Holding an extraterrestrial tale in our hands

This image obtained by the framing camera on NASA's Dawn spacecraft shows the south pole of the giant asteroid Vesta. Image: NASA/JPL-Caltech/UCLA/MPS/DLR/IDA

This image obtained by the framing camera on NASA's Dawn spacecraft shows the south pole of the giant asteroid Vesta. Image: NASA/JPL-Caltech/UCLA/MPS/DLR/IDA


Recently, scientists at Curtin University analysed samples from the second-largest asteroid in our solar system, Vesta. We had a hand, quite literally, in preparing samples for this analysis at the John De Laeter Centre. But even more exciting than handling extraterrestrial samples are the researchers’ findings about Vesta’s early life.


Prof Fred Jourdan said Vesta is of tremendous interest to scientists trying to understand more about what planets are made of, and how they evolved:

“Vesta is the only largely intact asteroid which shows complete differentiation with a metallic core, a silicate mantle and a thin basaltic crust, and it’s also very small, with a diameter of only about 525 km.

In a sense it’s like a baby planet, and therefore it is easier for scientists to understand it than say, a fully developed, large, rocky planet.”

Vesta was named after the virgin goddess of home and hearth from Roman mythology. To give you an idea of its size, you could squeeze at least three Vesta-size asteroids side by side in the state of New South Wales, Australia.

Vesta was visited by the NASA Dawn spacecraft in 2011. As a result of this mission it was observed that the asteroid had a more complex geological history than previously thought. With the aim of hoping to understand more about the asteroid, the Curtin research team analysed well-preserved samples of volcanic meteorites found in Antarctica that were identified as having fallen to Earth from Vesta.

Crushed sample of meteorite showing volcanic minerals. Image: Prof Fred Jourdan

Crushed sample of meteorite showing volcanic minerals. Image: Prof Fred Jourdan

Prof Jourdan explains his team’s research using these samples:

“Using an argon-argon dating technique, we obtained a series of very precise ages for the meteorites, which gave us four very important pieces of new information about timelines on Vesta.

Firstly, the data showed that Vesta was volcanically active for at least 30 million years after its original formation, which happened 4,565 million years ago. While this may seem short, it is in fact significantly longer than what most other numerical models predicted, and was unexpected for such a small asteroid.

Our research suggests pockets of magmas must have survived on Vesta, and were potentially related to a slow-cooling partial magma ocean located inside the asteroid’s crust.”

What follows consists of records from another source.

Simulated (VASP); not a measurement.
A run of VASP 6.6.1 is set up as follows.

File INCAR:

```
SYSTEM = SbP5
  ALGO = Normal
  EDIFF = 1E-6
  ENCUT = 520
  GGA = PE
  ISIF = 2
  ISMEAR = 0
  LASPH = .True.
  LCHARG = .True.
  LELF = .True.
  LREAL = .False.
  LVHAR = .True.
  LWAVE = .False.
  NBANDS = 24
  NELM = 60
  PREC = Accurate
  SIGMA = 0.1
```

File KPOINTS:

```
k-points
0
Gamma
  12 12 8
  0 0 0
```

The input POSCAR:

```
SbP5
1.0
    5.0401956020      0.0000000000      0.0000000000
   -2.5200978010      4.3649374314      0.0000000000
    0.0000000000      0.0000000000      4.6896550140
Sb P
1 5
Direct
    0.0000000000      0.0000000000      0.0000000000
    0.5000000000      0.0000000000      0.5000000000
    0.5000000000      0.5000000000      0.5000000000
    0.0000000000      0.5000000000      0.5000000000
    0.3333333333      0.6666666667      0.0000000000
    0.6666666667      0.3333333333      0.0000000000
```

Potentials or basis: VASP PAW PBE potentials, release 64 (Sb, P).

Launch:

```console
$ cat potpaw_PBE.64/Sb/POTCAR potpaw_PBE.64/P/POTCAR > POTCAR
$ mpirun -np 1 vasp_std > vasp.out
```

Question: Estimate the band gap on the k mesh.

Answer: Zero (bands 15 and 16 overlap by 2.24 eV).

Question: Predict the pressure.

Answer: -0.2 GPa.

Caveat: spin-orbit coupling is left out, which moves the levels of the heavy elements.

Co-researcher Dr Trudi Kennedy, also from Curtin’s School of Earth and Planetary Sciences, said the research identified the timeframes when very large impacts from asteroids striking Vesta carved out craters of ten or more kilometres deep into the asteroid’s volcanically active crust:

“To put this into perspective, imagine a large asteroid smashing into the main volcanic island of Hawaii and excavating a crater 15 kilometres deep – that gives you an idea of what tumultuous activity was happening on Vesta in the early days of our Solar System.”

Scientists further explored the data and were able to understand what was happening deeper in the asteroid by calculating how long it took for Vesta’s thick crustal layer to cool down. Some of these sample rocks were located far beneath the crust and as a result were not affected by the asteroid impacts, but, being relatively close to the mantle, they were strongly affected by the natural heat gradient of the protoplanet and were metamorphosed as a result.

Dr Kennedy explains what makes this interesting:

“Our data further confirms the suggestion that the first flows of erupted lava on Vesta were buried, deep into its crust, by more recent lava flows, essentially layering them on top of each other. They were then ‘cooked’ by the heat of the protoplanet’s mantle, modifying the rocks.”

The team also concluded that the meteorites they analysed were excavated from Vesta during a large impact, possibly 3.5 billion years ago. The fragments agglomerated into a rubble pile asteroid, which protected them from any subsequent impacts. A rubble pile asteroid is formed when a group of ejected rocks assemble under their own gravity, creating an asteroid that is essentially a pile of rocks clumped together.

Dr Kennedy concludes:

“This is very exciting for us because our new data brings lots of new information about the first 50 million years or so of Vesta’s early history, which any future models will now have to take in to account,”

It also raises the point that if volcanism could last longer than previously thought on the protoplanet, then maybe volcanism on the early Earth itself might have been more energetic than we currently think.”